I got sick of dragging my laptop out to the workshop, so I dug up my old Pi v1, slapped the latest version of Raspian on it, added some heat-sinks, cranked it up to 1Ghz and mounted it behind my workshop LCD Screen. Works great for viewing project docs and schematics while building and repairing stuff.
blueskull, I like your mess. Lots of nice goodies on the bench. The wall mount for your laptop is particularly nifty.
Blueskull. Be careful with your macbook!
Also, I am surprised that you can run both monitors off of one cable..that does look good for decluttering, so this must be new, are they daisy chained using Thunderbolt or something?
Thanks for the clip info.
Finished my bench yesterday and it is already chaos. Busy testing a FE-5680A Rubidium Reference standard. Thanks for all the previous posts. Great inspiration.
Any suggestions on improvements are welcome. (ESD mat is on the way..)
Do not run that rubidium without a proper heatsink!
yes, that is a good suggestion. It is not getting too hot at the moment but I would not enclose it without a heat sink.
Keep the Bench Porn coming.
A monitor arm would free up some shelf space, and maybe add another shelf as you've already maxed out what you have.
Testing my new HVP70 isolated probe. Had to wire up a frequency dependent attenuator since the data packets are tiny compared to the mains voltage. It still kinda boggles the mind that it's possible to stream HDTV over the power lines.
Project Rainbow in its glory.
I like the box marked "fragile" tossed casually upon the pile.
It was placed there so it would be far enough in not to be knocked over by any of the furballs, though that probably wasn't necessary. It contains (4) 6021W subminiature tubes from the 'bay, and is what they shipped in. The seller packaged them very well, wrapping them in pairs in small bubble wrap, then putting the pairs in a small octal tube box, then putting that in the aforementioned box, immobilized therein with peanuts. I could probably throw them against the wall with all my might and they'd be fine.
-Pat
It contains (4) 6021W subminiature tubes from the 'bay, and is what they shipped in. The seller packaged them very well, wrapping them in pairs in small bubble wrap, then putting the pairs in a small octal tube box, then putting that in the aforementioned box, immobilized therein with peanuts. I could probably throw them against the wall with all my might and they'd be fine.
What are you doing with them? Portable audio amp?
Just a word of suggestion, that these may be microphonic if you carry them around.
I've made portable amps out of 6N16B, and they are very microphonic.
I'm thinking just a really tiny tube amp; something that would still be line powered and sit on a shelf.
-Pat
Testing my new HVP70 isolated probe. Had to wire up a frequency dependent attenuator since the data packets are tiny compared to the mains voltage. It still kinda boggles the mind that it's possible to stream HDTV over the power lines.
I have found one truth to be self evident in my hobby of studying history, anything is possible and that which is not yet seen as possible is merely not properly understood.
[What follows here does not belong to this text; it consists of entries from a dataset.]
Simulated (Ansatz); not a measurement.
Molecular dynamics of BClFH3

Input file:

I had to work hard to find room for an electronics workbench in my workshop! As you can see, I decided to convert the work area shown in the first photo, then packed my gear around there. Today I have to find yet more room for a desoldering station :-) The rest of the workshop is full of machine tools so further expansion possibilities are 'limited'.
ChrisH
I had to work hard to find room for an electronics workbench in my workshop! As you can see, I decided to convert the work area shown in the first photo, then packed my gear around there. Today I have to find yet more room for a desoldering station :-) The rest of the workshop is full of machine tools so further expansion possibilities are 'limited'.
ChrisH
The fan on your bench is a solder fume extractor? With a on/off switch and potentiometer for the speed?
I want to build something similar for my bench that's why it caught my attention
Mmmmm... Vertical milling machine. Want!!
Nice setup you have there, but yes, you certainly don't seem to have much space to spare!
-Pat
The desoldering machine arrived today as promised and I managed to squeeze it into a corner of the bench :-) Anything else I buy then something will have to go - I may need to sacrifice the stereo music system under the bench top... LOL. It was my daughter's and she grew out of it - seems she has an iPhone permanently grafted to her head instead (and I didn't want to just throw it out).
My stereo microscope is very old, but was made by Zeiss and is optically superb. It came with a bunch of accessories like additional viewing ports (for camera and second eyepieces so someone can see what you're doing). Got it for nothing so can't complain :-)
Chris nice indeed, got a lot of similar tools, also Myford Lathe, just older, chinesium Mill, but my shop is split across different rooms/areas. Electronics lab in one, reloading and guns in another adjacent room. Lather in yet another one and mill in another area. Still need to move the mill to same place as the lathe and Mig/Tig area. The electronics area was only build earlier this year.